Like Dickens, Eliot is interested in distinctive modes of speech and it therefore seems entirely natural to reform the poem as dialogue spoken by a variety of characters. Although Caroline Raphael’s production uses nothing but Eliot’s words, assigning various sections to a collage of voices lends the piece a gripping unity which it can lack on the page and emphasises the dramatic nature of the piece. Various monologues intertwine to provide the aural equivalent of a collage which ranges across time and space. The central figure of blind Tiresias (David Calder) lends a mythical quality to proceedings which contrast baldly with the prosaic witterings of a woman in a pub (Tilly Vosburgh). A clairvoyante and a seer (Maggie Steed and Adrian Edmondson) prophesy an individual and collective future while an actor and a poet (David Haig and Paul Ready) hark back to the past. Haig in particular does a fine job of the pastiche of Enobarbus’s Cleopatra speech; Shakespeare is just one of many dramatists and poets quoted by Eliot in the text alongside Thomas Kyd, John Webster and Milton. Whether each element strictly follows Eliot’s own thoughts on who is speaking is not clear but as a way of making sense of a deliberately fragmented and often confusing text it gives the poem a unity which engages and resonates.

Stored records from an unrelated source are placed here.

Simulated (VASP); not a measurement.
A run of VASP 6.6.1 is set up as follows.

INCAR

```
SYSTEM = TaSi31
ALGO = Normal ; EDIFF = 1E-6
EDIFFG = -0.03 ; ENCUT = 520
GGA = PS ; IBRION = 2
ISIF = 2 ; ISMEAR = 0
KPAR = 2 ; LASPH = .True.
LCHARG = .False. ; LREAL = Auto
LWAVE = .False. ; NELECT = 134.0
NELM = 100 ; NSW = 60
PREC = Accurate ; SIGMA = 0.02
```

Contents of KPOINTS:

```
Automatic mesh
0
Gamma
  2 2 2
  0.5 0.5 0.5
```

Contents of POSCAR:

The sound design of David Thomas is fundamental to this presentation and brings many elements vividly to life. Snatches of Wagnerian opera jostle for attention with the lapping water of the Thames and busy commuters crossing the river’s bridges, the dry heat of a desert landscape is cleverly delineated by a soundscape. In the latter stages there are some news flashes of portentous events such as the Kennedy assassination which is the one concession to roaming outside of Eliot’s own text. A lengthy preface examines the work in more detail; if you are familiar with the poem it probably won’t tell you anything you don’t already know but if it’s all new to you, this is a useful listen too.
Following Ralph Fiennes’ recent touring onstage rendering of Eliot’s Four Quartets this is another dramatized version of a lengthy piece of poetry which works very well and goes some way to supporting the claim that Eliot was a conscious of the stage as he was of the poetic text. He did, of course, go on to try his hand with some poetic dramas of his own later in his career such as The Cocktail Party, Murder In The Cathedral and Cats. Well, at least he provided the words for the latter; I think there was probably someone else who had more of an influence on that particular show.